For some of the others who have contributed, here are a few other questions I had:

Quote:
Originally Posted by NorseHorse View Post
My recording philosophy was heavily influenced by my time at the Classical Music Library Online. Over the course almost two years, I listened to thousands of recordings in quick succession. They came from labels, ensembles, and engineers all around the world. Orchestral music, band music, choral music... new music, old music... everything from chant to Xenakis, Haydn to Mackey, string quartets to saxophone quartets.
Hi Christian, thank you again for sharing your thoughts in this thread. Since you have so many hours of critical listening as part of your process/development, I'd love to hear a little bit more about what goes through your mind when listening carefully to a piece of music. Especially if you can recall some aspects of this which have changed over time -- things you are now more conscious of than previously, etc.


Quote:
Originally Posted by hughshouse View Post
There is also a very important philosophical question to resolve pursuant to the issue Brent has raised. Do you possess the "personal people skills" to make positive suggestions to remedy a flawed performance or the courage to gracefully walk away from a performance that is well beyond corrective measures and most important of all the wisdom to know the difference?
Hugh, thank you very much for your thoughts, I really appreciate it. Obviously you covered a lot of important ground, but the above comment struck me in particular as something which might be interesting to hear more about from your point of view. This important "artist relations" aspect of the recording process has always struck me as one of those paradoxical skills which can probably only truly develop through hands-on experience, and yet having this skill highly developed in advance, as Plush noted, helps keep the recording date flowing smoothly and builds a positive reputation, etc.

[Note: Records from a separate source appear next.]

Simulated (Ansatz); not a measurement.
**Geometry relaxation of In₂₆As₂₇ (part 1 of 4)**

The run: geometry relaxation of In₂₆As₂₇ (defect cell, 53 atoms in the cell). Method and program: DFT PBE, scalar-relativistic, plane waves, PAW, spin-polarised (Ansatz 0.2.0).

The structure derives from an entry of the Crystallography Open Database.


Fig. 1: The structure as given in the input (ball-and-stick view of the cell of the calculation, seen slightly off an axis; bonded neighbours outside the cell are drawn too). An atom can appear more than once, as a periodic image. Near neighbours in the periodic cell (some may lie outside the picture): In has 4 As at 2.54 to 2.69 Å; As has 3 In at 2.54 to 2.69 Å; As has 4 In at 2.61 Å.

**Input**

I try to carefully observe older and more experienced engineers, as well as treating even a frustrating recording in terms of venue acoustics (let's say) as a chance to improve some of these skills. What else do the more experienced folks recommend, I wonder?



Also, for anyone else who cares to comment, one topic from my OP which is of great interest to me personally, though we haven't really gotten into it yet:

In what areas are you currently striving/experimenting as more experienced engineers? New mic array techniques? Correspondence with colleagues in other countries? Honing and perfecting time-honored techniques ever closer to their Platonic ideal?